Activation Modulation and Recalibration Scheme for Weakly Supervised Semantic Segmentation
This work improves scene understanding and automatic driving by enhancing segmentation accuracy with only image-level supervision, though it is incremental as it builds on existing CAM-based methods.
The paper tackles the problem of weakly supervised semantic segmentation by addressing the tendency of Class Activation Maps to focus only on discriminative regions, proposing an activation modulation and recalibration scheme that achieves state-of-the-art performance on the PASCAL VOC 2012 dataset, surpassing methods with stronger supervision like saliency labels.

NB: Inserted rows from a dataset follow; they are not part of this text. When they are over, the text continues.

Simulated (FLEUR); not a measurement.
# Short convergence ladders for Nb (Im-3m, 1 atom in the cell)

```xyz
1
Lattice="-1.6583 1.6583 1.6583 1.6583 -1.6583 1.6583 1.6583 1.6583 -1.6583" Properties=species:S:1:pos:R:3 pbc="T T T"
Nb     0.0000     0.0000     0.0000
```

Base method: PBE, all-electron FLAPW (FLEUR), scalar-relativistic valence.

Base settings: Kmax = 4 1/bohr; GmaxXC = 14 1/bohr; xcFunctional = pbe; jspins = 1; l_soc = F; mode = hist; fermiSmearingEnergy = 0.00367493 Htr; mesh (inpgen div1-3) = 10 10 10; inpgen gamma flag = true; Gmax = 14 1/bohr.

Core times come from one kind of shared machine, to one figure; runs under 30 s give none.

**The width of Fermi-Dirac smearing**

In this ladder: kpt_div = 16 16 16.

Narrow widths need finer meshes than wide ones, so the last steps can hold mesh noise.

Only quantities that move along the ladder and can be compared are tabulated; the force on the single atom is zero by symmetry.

Image-level weakly supervised semantic segmentation (WSSS) is a fundamental yet challenging computer vision task facilitating scene understanding and automatic driving. Most existing methods resort to classification-based Class Activation Maps (CAMs) to play as the initial pseudo labels, which tend to focus on the discriminative image regions and lack customized characteristics for the segmentation task. To alleviate this issue, we propose a novel activation modulation and recalibration (AMR) scheme, which leverages a spotlight branch and a compensation branch to obtain weighted CAMs that can provide recalibration supervision and task-specific concepts. Specifically, an attention modulation module (AMM) is employed to rearrange the distribution of feature importance from the channel-spatial sequential perspective, which helps to explicitly model channel-wise interdependencies and spatial encodings to adaptively modulate segmentation-oriented activation responses. Furthermore, we introduce a cross pseudo supervision for dual branches, which can be regarded as a semantic similar regularization to mutually refine two branches. Extensive experiments show that AMR establishes a new state-of-the-art performance on the PASCAL VOC 2012 dataset, surpassing not only current methods trained with the image-level of supervision but also some methods relying on stronger supervision, such as saliency label. Experiments also reveal that our scheme is plug-and-play and can be incorporated with other approaches to boost their performance.